The product receives a request, message, or directive from an upstream component, but the product does not sufficiently preserve the original source of the request before forwarding the request to an external actor that is outside of the product's control sphere. This causes the product to appear to be the source of the request, leading it to act as a proxy or other intermediary between the upstream component and the external actor.
Enforce the use of strong mutual authentication mechanism between the two parties.
Whenever a product is an intermediary or proxy for transactions between two other components, the proxy core should not drop the identity of the initiator of the transaction. The immutability of the identity of the initiator must be maintained and should be forwarded all the way to the target.
Automated static analysis, commonly referred to as Static Application Security Testing (SAST), can find some instances of this weakness by analyzing source code (or binary/compiled code) without having to execute it. Typically, this is done by building a model of data flow and control flow, then searching for potentially-vulnerable patterns that connect "sources" (origins of input) with "sinks" (destinations where the data interacts with external components, a lower layer such as the OS, etc.)
CVE-1999-0017FTP bounce attack. The design of the protocol allows an attacker to modify the PORT command to cause the FTP server to connect to other machines besides the attacker's.

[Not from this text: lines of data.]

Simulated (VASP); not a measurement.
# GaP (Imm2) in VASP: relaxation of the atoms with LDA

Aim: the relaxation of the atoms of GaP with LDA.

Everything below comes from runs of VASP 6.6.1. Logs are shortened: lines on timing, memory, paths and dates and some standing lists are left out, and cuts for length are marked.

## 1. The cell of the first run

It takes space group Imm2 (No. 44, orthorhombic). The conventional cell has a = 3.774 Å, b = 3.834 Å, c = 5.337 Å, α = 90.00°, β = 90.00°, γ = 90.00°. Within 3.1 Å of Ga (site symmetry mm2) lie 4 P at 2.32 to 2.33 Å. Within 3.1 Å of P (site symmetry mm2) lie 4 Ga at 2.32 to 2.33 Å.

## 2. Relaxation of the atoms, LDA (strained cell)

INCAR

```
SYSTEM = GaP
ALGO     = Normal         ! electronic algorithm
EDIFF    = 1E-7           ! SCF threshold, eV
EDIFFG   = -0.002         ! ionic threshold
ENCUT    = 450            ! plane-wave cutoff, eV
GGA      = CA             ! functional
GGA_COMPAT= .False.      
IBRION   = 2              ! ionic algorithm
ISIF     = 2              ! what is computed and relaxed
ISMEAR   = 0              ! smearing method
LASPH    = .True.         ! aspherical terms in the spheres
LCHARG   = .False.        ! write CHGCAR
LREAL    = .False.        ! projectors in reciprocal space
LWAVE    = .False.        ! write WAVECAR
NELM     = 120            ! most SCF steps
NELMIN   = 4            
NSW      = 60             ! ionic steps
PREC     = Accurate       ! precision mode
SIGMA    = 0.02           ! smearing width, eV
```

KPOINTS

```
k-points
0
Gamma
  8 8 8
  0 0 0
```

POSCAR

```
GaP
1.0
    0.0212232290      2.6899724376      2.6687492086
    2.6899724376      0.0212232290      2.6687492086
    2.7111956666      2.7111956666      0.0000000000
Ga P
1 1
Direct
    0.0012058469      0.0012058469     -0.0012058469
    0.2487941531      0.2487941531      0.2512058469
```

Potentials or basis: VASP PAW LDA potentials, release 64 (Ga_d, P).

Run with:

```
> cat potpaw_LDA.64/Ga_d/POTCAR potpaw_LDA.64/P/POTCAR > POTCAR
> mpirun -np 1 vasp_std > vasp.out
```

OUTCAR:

CVE-1999-0168RPC portmapper could redirect service requests from an attacker to another entity, which thinks the requests came from the portmapper.
CVE-2005-0315FTP server does not ensure that the IP address in a PORT command is the same as the FTP user's session, allowing port scanning by proxy.
CVE-2002-1484Web server allows attackers to request a URL from another server, including other ports, which allows proxied scanning.
CVE-2004-2061CGI script accepts and retrieves incoming URLs.